On Friday, the Department of Homeland Security announced the officer involved was under investigation.
“The officer’s conduct in this video is unacceptable and beneath the men and women of ICE,” said DHS Assistant Secretary Tricia McLaughlin in a statement. “Our ICE law enforcement are held to the highest professional standards, and this officer is being relieved of current duties as we conduct a full investigation.”
The same agent violently accosted a child in the hallway weeks earlier, as documented by Joseph Gallina, founder of Call to Activism.
The incident has sparked outrage from New York officials.
Congressman Dan Goldman, whose district includes the courthouse, called it an example of “secret police officers who are attacking our communities with excessive violence…and they just think that they can do it with impunity, because nobody is holding them accountable.”
Eckert noted that the aggressive tactics represent a sharp departure from past practice.
“These sorts of actions were outside the norm historically for ICE agents,” he said. “Yet under Trump’s second term, immigration courts have shifted from being seen as relatively safe venues into places where immigrants face the risk of surveillance, arrest and sometimes even violence.”
According to the reporter, the administration’s immigration crackdown has proceeded with diminished oversight.

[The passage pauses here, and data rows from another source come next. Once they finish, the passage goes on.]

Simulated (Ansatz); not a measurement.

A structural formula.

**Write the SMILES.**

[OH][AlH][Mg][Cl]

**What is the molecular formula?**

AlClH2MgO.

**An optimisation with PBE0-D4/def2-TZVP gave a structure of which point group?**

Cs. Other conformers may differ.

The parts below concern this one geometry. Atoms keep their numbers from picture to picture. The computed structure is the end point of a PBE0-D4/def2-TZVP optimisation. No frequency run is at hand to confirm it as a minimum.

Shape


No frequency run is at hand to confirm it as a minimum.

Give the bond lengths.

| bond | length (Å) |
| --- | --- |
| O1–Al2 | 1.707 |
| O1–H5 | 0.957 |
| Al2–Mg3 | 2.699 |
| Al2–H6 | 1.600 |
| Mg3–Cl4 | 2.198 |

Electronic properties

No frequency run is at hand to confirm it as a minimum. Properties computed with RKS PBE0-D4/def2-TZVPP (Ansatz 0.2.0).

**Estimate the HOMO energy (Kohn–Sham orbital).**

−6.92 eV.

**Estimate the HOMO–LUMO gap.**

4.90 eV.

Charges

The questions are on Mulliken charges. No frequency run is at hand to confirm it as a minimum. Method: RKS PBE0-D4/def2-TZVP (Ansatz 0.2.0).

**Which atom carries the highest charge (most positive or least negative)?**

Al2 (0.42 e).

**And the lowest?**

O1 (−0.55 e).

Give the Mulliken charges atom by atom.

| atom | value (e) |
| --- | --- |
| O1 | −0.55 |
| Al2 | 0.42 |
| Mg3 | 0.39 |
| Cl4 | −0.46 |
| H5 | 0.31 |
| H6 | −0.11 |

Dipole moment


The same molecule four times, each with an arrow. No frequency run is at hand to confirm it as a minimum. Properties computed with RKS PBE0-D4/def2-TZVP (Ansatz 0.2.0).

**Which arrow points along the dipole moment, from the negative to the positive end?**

“The Trump administration has continually escalated its immigration crackdown. And the oversight arm that would typically keep DHS in check, its Office for Civil Rights and Civil Liberties, was dismantled,” Eckert said.
The courthouse arrests are part of a broader enforcement strategy that has seen ICE agents frequently detain immigrants at their scheduled court appearances.
For asylum seekers like Monica Moreta-Galarza, who followed legal procedures to present her case, the courthouse has become a site of fear rather than refuge.